Atatiana Jefferson. was killed nearly three weeks ago on Oct. 12. The 28-year-old was shot fatally shot by former Fort Worth police officer Aaron Dean. The murder trial is on the way and a judge has made his first major ruling.
According to WFAA, Judge David Hagerman “issued a gag order in the murder trial of a white Fort Worth police officer who shot a Black woman in her home.” He wrote in the ruling,. “An order restricting publicity in this case is necessary in order to prevent imminent and irreparable harm to the judicial process.”
The ruling also read, “Any attorney participating in, or any attorney associated with the trial of this cause…as well as the Defendant and any personnel of the Tarrant County Criminal District Attorney’s Office, shall not furnish any statement or information…”

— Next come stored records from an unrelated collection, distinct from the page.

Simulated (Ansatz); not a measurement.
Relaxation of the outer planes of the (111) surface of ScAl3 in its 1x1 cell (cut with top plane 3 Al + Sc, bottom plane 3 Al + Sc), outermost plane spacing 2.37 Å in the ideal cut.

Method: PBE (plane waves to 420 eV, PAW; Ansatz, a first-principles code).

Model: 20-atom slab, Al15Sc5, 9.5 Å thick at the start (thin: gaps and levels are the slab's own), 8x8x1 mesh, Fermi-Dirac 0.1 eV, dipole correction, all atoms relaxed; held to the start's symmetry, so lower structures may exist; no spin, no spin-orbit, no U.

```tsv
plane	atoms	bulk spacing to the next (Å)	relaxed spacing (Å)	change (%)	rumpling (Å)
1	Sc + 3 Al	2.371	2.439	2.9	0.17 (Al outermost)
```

On early Saturday morning, Oct. 12, an officer responded because a concerned neighbor requested a wellness check. Atatiana Jefferson died about 2:30 a.m. local time, after an officer killed her in her own home by shooting his gun through a window. Jefferson was reportedly playing video games with her nephew.
Bodycam footage showed that Jefferson was shot within four seconds of the officer arriving.
Dean was arrested and charged with murder, but not before he was allowed to resign from the police force. He was released on bond after spending fewer than four hours in jail.
Since June of this year, Fort Worth police have fatally six people, four of them being Black.
Mayor Betsy Price is blaming Jefferson’s killing and the others on a “rookie” mistake. Dean was only on the force for 18 months. “One thing I do have concerns about, and Chief Kraus is already addressing it, is the pairing of two rookies together, particularly on a late-night shift,” the mayor stated. She claims that is “quickly being undone.”
There have been calls for her to step down, which she responded with, “I think that everybody’s entitled to their own opinion,” Price said. See the interview below:
Hopefully, Dean will not get any hugs or a Bible from the judge during the trial.